Musical banter #3 (4.5.129-138)

PETER                                    Prates too! What say you, James Soundpost?

THIRD MUSICIAN      Faith, I know not what to say.

PETER                        O, I cry you mercy, you are the singer; I will say for you: It is ‘music with her silver sound’ because musicians have no gold for sounding.

                                                ‘Then music with her silver sound

                                                With speedy help doth lend redress.’        Exit.

FIRST MUSICIAN       What a pestilent knave is this same!

SECOND MUSICIAN  Hang him, Jack! Come, we’ll in here, tarry for the mourners, and stay dinner.                                                                                                Exeunt.            (4.5.129-138)
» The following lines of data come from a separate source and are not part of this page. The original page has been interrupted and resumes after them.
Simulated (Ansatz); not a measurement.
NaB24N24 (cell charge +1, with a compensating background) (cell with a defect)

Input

Rubbish again, Peter says. There is in fact quite a good joke here, relatively speaking: this is the only thing that the Third Musician says – Faith, I know not what to say– and he’s addressed as Soundpost by Peter. A soundpost is indeed a part of a stringed instrument, connecting the belly and the back of a fiddle, for instance – but a post is also proverbially silent and deaf. In a way, Peter is saying, have you got anything to say for yourself? Of course you haven’t, you’re the singer. If there’s still an element of male competitiveness to the banter then that could be enhanced by the singer (if he’s been heard already) being a male alto, singing in falsetto: castrati were unknown in England but that didn’t stop jokes being made at the expense of such singers (the repellant Cloten in Cymbeline refers to his hired singer as an unpaved – that is stoneless, that is castrated – eunuch, which is both rude and tautological, but that’s Cloten). (Imagine what Peter, or Cloten, could find to say about a drummer. Or a viola player.) Mostly Peter just wants to show off that he knows the song, and he can sing it too; the answer to his question is that music does indeed heal, lend redress, and specifically by rebalancing the humours, which is where he came into the scene, asking for music to purge his melancholy and make him feel better. And that’s Peter out of there, and the musicians deciding to make the best of things, stick around, cadge some food, and then offer their services at the funeral.

So this is the end of act 4. The mood has been lightened by this little interlude, I think; the shift into prose has, in any case, relaxed things (act 5 will be entirely in verse), and we can think, actually, Juliet’s not dead, this is the plan, and it is working. It’s working. It has to work.